Closed ChrisAGBlake closed 8 months ago
Hi Chris, I'm afraid it requires some further tricks not included in this codebase to train a 0.25deg model unrolled to 3 days within TPU RAM limits on TPUv4. The main ones being some additional gradient checkpointing, and offloading some gradient checkpoints from device to host RAM. Our code for this is more tied to internal infrastructure and so the scope for this initial open sourcing was mainly focused on supporting inference, and basic gradient computation for versions of the model that fit more easily into RAM.
Closing as no work imminently planned in this direction in the open source codebase, although the above might give you some hints if you wanted to roll your own.
Closing
In the paper it states that you're using the TPU v4 chips, which have 32 GB memory accessible per TPU core I believe. When trying to train the high res version (on nvidia GPU currently) I seem to use > 48 GB of VRAM for a batch size of 1 per GPU.
I'm using code in the example notebook with minimal modification.
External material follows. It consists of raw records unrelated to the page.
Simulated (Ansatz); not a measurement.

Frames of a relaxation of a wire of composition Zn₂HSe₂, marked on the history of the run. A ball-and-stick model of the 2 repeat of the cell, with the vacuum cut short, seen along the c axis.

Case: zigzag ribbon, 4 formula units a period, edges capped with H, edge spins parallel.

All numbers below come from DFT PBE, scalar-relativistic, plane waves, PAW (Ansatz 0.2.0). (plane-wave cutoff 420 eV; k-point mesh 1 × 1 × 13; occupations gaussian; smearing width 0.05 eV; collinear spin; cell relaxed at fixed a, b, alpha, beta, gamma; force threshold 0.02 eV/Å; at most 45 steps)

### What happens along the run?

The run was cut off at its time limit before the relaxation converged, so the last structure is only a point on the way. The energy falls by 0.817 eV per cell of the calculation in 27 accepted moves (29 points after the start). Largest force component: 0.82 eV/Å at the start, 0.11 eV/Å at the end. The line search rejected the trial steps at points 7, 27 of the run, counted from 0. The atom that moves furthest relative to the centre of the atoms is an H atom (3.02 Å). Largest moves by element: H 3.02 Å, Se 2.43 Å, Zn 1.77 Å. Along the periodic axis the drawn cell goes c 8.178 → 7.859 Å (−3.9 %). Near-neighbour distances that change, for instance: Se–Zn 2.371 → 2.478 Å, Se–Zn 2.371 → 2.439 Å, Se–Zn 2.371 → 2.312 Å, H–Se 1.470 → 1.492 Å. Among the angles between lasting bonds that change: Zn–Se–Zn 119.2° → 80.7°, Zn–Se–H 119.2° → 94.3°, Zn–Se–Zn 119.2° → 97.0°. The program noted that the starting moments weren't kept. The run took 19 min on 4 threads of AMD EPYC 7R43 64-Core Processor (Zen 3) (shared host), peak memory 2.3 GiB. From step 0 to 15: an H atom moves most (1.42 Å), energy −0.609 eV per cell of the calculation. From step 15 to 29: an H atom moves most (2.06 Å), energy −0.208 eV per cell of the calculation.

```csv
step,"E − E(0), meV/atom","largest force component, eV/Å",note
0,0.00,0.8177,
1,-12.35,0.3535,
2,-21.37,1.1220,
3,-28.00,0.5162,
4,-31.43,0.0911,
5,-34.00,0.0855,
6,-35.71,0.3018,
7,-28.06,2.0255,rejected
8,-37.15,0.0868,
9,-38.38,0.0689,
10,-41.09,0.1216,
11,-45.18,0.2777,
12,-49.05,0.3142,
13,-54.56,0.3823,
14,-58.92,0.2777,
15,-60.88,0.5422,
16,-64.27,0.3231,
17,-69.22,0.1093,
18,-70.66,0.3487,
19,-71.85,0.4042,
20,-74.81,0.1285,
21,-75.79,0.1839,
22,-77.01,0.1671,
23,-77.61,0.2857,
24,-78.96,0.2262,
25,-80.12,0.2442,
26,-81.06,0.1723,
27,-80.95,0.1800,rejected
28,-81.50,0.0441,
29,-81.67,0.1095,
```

Are there any other things that need to be done in order to get the memory useage down below 32GB for the high res model? I note that gradient checkpointing and bfloat16 are already setup in the example notebook in this function if I'm understanding it correctly?
Do the model inputs (xarray datasets) need to also be cast to a different precision instead of float32?
I'm unsure how to get the memory usage down further so that it could be run on the TPU v4 or something like an 40 GB A100.